Courts have no business deciding policy matters. It should be the exclusive domain of the government of the day. If that is what the government wanted to hear from the Supreme Court while moving the Presidential reference on allocation of natural sources, then it has some reason to smile after the court came out with its opinion today.
Is the government the final authority in policy matters regarding allocation of natural resources? That was the primary understated question from the government in the Presidential Reference. The court today clarified that indeed it is. It held that auction is not a must for all natural resources and accepted that the government was free to frame policies for allocations. The reference was necessitated by the cancellation of all 2G spectrum licences issued in 2008 by a Supreme Court bench. The bench had asked the government to go for the auction of scarce natural resources.
The court held that consideration of public good gets priority over profit maximisation while framing policies. The government could interpret it as subtle disapproval of the Comptroller and Auditor General’s (CAG’s) estimation of loss from different allocations made by it. The national auditor had put it in a serious political crisis after throwing up fantastic presumptive loss figures in 2G allocations as well as coal allocations – Rs 1.76 lakh crore and Rs 1.86 lakh crore respectively. The government has been alleging that CAG is making policy prescriptions through auditing tools and is transgressing its constitutional role in the process.
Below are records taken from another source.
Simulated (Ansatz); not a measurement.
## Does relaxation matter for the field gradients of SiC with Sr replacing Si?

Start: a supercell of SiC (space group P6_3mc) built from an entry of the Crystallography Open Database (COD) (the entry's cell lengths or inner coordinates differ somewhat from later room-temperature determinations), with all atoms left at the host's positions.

Communications Minister Kapil Sibal is gloating already. Addressing the press today, he said the court’s opinion meant that no constitutional authority had the right to tell the government that natural resources should have been auctioned when auction was not the method in use at the time of making allocations.
“The judgement is applicable to all constitutional authorities, including CAG. We have been saying that policy making comes under the purview of the government. First-come-first served policy was good at that time when it was implemented. Policy prescription has to be set up by the government. A judgement stands for what it decides,” he said. His reference was to the 2G spectrum and coal allocations. The court, however, kept the verdict of one of its benches on spectrum allocations untouched. The government can find relief from the court’s opinion in the coal allocation irregularities.
The Supreme Court’s opinion also redrew the line between the roles of the executive and the judiciary. In the 2G verdict there was clear indication that the bench was overstepping its constitutional role. “Which policy is the best is the wisdom of the executive, since the judiciary doesn’t have the expertise to decide which method is suitable for disposal of a particular natural resource,” the judges held.
This should have been the ideal arrangement from the beginning itself. The courts should have concerned themselves with acts of illegality in allocations of coal blocks and spectrum and helped shatter the wall of opacity concealing the dirty secrets of the well-entrenched politician-crony capitalist nexus which flourished under the discretionary allocations regime. It seems at some point the judges got overwhelmed by the public mood against against corruption and lost sight of their original duty.
The court’s decision will bring sobriety back to the relationship between the executive, judiciary and the legislature. The government’s stand is vindicated—at least on matters of policy—but does it have the right to be happy? The court by no means absolves it of guilt in allocations reeking of favouritism, misuse of power and illegality. It’s still a long, long way before it starts looking good.